Abbott free to push his North Shore politics

Unless the inner-city leftists can get the Western Sydney types back on side, Tony Abbott will be left free to push measures that benefit his North Shore constituents to the detriment of others, writes Nigel Bowen.

Post budget, entire episodes of Q&A have passed without a single question from the audience about same-sex unions and the newspapers are full of hard-luck stories rather than think pieces about transphobia.

Could it be the Left is on the verge of re-engaging with bread-and-butter distributional issues?

There are not a lot of parallels between my life and Tony Abbott’s but as luck would have it we were both raised in the upper middle class milieu of Sydney’s North Shore.

Before proceeding further I should point out that Abbott’s current neighbourhood and my former one, while Liberal Party heartland, is neither monolithically conservative nor affluent. The area is neither devoid of low to middle income earners nor people with left-of-centre views – the likes of Tim Freedman, Peter Garrett and Mike Carlton, for example, are all past or current residents.

That noted, I believe it’s fair to say Abbott is, to an extent yet to be fully appreciated, a product of his environment and that his first budget faithfully reflects what might be labelled the North Shore worldview.

In brief, such a Weltanschauung can be boiled down to the following fundamentals: the ALP are incompetent socialists who will invariably blow up the economy whenever they gain control of the Treasury benches; public servants are bludgers; unions are a dangerous scourge; the average worker is indolent at best and dishonest at worst and welfare recipients are scroungers who should pull themselves up by the bootstraps.
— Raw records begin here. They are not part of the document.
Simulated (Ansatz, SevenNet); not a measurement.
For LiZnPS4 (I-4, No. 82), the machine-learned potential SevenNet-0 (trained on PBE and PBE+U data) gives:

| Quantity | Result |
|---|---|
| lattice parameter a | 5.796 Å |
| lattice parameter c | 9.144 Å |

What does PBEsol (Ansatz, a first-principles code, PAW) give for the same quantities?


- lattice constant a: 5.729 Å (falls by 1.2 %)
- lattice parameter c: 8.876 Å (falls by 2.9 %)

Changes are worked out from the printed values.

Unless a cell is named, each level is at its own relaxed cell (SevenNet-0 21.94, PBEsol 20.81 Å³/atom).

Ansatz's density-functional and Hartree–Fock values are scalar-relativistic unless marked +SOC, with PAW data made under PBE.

Of course, such an outlook is hardly confined to Sydney’s North Shore. Both throughout Australia and in many other countries, it’s the default position of those who are well-positioned enough to opt out of the public system themselves and resent having to shell out to provide health and education services, as well as welfare and old-age pensions for the improvident lower orders.

While displaying a Google-like ingenuity at using negatively geared property, family trusts and self-managed super funds to minimise his or her tax, your North Shorian (both actual and honorary) remains all too painfully aware they are getting a bad deal. And he or she is not accustomed to being on the losing side of a transaction.

The point of this piece isn’t to debate the merits or otherwise of this Ayn Randesque mindset – North Shorians vote for their economic interests, as would be expected. The interesting issue is that in the last seven federal elections enough non-North Shorians – many of them unionists, public servants, low to middle income employees and welfare recipients – have voted for the Coalition to give it an impressive five wins/one draw/one loss record.

Both Abbott and I grew up in simpler times when it was assumed that Westies (both actual and honorary) would support Labor. Indeed, the notion they’d embrace the Liberal Party seemed to make as much sense as Penrith Panthers fans burning their club jerseys and opting to barrack for the Manly Sea Eagles or embrace rugby union.

To make sense of this political development we need to introduce a third grouping into the equation, many of them the upwardly mobile offspring of Westies or the downwardly mobile ones of North Shorians.

As is frequently observed, Inner City Types, while lacking the demographic heft of the Westies or the economic muscle of the North Shorians, are disproportionately represented among the ranks of progressive activists, ALP and Green politicians, public servants, academics, artists and, ahem, journalists.

As is also frequently observed, for the last three decades Inner City Types have had little interest in the meat and potato distributional issues of politics, preferring to devote their time and energy to causes that either have a direct bearing on people like them (i.e. seeking to ensure that well-educated, middle to upper-middle class women have the same career opportunities as well-educated, middle to upper middle class men) or relate to appealingly exotic oppressed groups (i.e. Indigenous Australians, East Timorese, Tibetans, Palestinians, boatpeople, transsexuals).

That the Westies – increasing numbers of whom were dealing with mortgage stress, job insecurity and four hour commutes to work – failed to show the appropriate concern for those experiencing Third World Problems, or saw them as competitors for scarce resources, was taken by Inner City Types as proof of their irredeemably reactionary boganism.

Of course, while the Left has been otherwise engaged the Right has been busily reversing many of the hard-won progressive victories achieved from the time of the Great Depression until the overturning of the post-war Keynesian settlement at the beginning of the 1980s.

The Coalition has now started in on undermining the social wage, which was meant to be the pay-off to non-North Shorians for the painful neo-liberal restructuring of the economy under Hawke-Keating, and which was largely maintained by the populist Howard.

If the Coalition wins a second term – and post-war history suggests a conservative federal government can expect at least three terms and possibly up to nine – deregulating the industrial relations system will undoubtedly be next on the agenda.

In much the same way Inner City Types are given to gazing wistfully at the Nordic social democracies, North Shorians admire the US, a nation where the wealth creator is venerated.

Unless the Inner City Types can rethink their political priorities and get the Westies on side, Abbott, long dismissed as “some kind of old-fashioned DLP pseudo-socialist” by observers ranging from Peter Costello to Mark Latham, looks set to Americanise Australia in a way that benefits his own North Shore constituents while imposing significant hardship on those less well located.